The Road to Betterment:
- Dump baggage.
- Get my ass in gear for school.
- Work out.
Got the first one done. Am working on the third one. I've been keeping an almost regular schedule when it comes to doing push-ups. Did you know that the shower curtain bar in the South showers is surprisingly sturdy? Makes for a GREAT chin-up bar. And it's right there everytime I take a shower, which is every day. I already feel a lot better now that I've been doing this just a little bit.
Um, that second one, though? I'll get back to you after this week is over... I need to finish up three lab reports and study for three different exams. At least this week ends on Wendesday at 3:05PM, though! Yay for fall break! Yay for not having a reason to go home anymore! It'll be nice and laid back this weekend. I imagine Phil and I will finally get around to beating Mega Man 9 this weekend too.
Over the past two months or so I've acquired a fair amount of small t-shirts that fit a hell of a lot better than my old larges. Hell, some of my larges were actually extra-large, that I've had since junior high! WTF. These smalls fit a lot better. I really like how they look on me too. Paul Schizzy thought I lost weight when he saw me the other day, but it's really just because I'm wearing shirts that fit a hell of a lot better now.

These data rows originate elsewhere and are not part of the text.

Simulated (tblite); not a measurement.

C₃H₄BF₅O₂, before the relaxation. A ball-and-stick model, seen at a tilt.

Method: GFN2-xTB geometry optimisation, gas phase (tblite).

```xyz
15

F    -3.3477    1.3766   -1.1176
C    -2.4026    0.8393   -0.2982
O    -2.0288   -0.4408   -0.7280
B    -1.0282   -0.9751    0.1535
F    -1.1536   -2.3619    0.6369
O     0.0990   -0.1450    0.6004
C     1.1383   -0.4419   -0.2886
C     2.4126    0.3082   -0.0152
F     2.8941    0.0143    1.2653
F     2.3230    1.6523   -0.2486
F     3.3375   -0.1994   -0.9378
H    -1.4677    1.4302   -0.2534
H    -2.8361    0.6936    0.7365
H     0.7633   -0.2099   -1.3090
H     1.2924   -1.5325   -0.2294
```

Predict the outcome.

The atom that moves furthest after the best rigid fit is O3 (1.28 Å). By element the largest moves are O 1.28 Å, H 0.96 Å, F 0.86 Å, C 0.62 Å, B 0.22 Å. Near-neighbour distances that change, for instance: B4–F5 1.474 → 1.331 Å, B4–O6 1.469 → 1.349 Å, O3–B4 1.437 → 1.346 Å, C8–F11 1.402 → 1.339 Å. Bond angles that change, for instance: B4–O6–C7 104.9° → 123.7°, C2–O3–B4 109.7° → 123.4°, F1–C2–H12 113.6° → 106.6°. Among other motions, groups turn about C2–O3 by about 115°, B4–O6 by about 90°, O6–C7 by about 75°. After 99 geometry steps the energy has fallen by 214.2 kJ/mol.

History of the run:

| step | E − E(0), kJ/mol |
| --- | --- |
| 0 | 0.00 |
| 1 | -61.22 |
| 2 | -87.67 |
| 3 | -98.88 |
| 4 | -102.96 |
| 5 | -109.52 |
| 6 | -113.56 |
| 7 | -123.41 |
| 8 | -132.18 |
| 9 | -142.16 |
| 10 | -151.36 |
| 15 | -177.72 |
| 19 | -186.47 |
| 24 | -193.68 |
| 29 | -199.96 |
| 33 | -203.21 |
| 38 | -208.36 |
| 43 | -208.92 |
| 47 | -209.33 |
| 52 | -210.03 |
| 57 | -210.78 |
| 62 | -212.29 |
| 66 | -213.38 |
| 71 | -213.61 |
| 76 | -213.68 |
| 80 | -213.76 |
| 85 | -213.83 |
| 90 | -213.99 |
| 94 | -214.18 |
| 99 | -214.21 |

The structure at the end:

The one-acts and improv that I saw on Friday were really well done. No offense to the one-act directors or actors, but improv is consistently better than whatever follows them. Especially the comedian Thursday night. She was complete balls.
Changes
I've got it in my head these past few days that I should get a haircut, but I have no idea what I would do. I liked it when it was short like it was almost precisely a year ago. I also love having the long bangs that come down the side of my face. I miss how my hair would look after I waited for the El on the platform and after I walked to work during the summer. The wind shaped my hair very nicely and I just don't have that anymore. I could emulate the look with hair stuff and a hairdryer, I'm sure, but that a) requires money and b) requires time that would make me feel like a girl. Neither of which is all that desirable. We'll see what happens, if anything I need at least a trim and to bring the back up a little bit more than the rest. Though that might end up looking gay or extra-feminine. I don't know. And it's pretty much decided that I have to keep some sort of goatee going, because otherwise I look far too feminine in the face. I just have to figure out how long I want to keep the thing and then how to keep it that long. All I've always done is let it get stupid long and then shave it all off.
I constantly have dreams about my bottom front tooth being loose and falling out. Last night I had one about all of my bottom front teeth being loose. And to quite a degree, too. It was very unnerving. I finally had that wake-from-a-dream-into-another-dream situation too. I was running around some warehouse and felt my teeth loose. I woke up and was laying in bed, and tried playing with my teeth, they were still loose. I woke up again and all was fine. I don't recall if this was the final time I woke up.
I talked with Jacki a few hours ago. I think my attitude change helped a lot. She said some things that hurt me, but only because she felt/is that way now because of the things I said a week ago that hurt her. I would rather her tell me the truth though. Neither of us knows what's going to happen from here, but I feel a lot better right now. In the end I have learned a lot that is bound to serve me well and that's what life is about.. growing.
Now to eat some food and play some Kirby.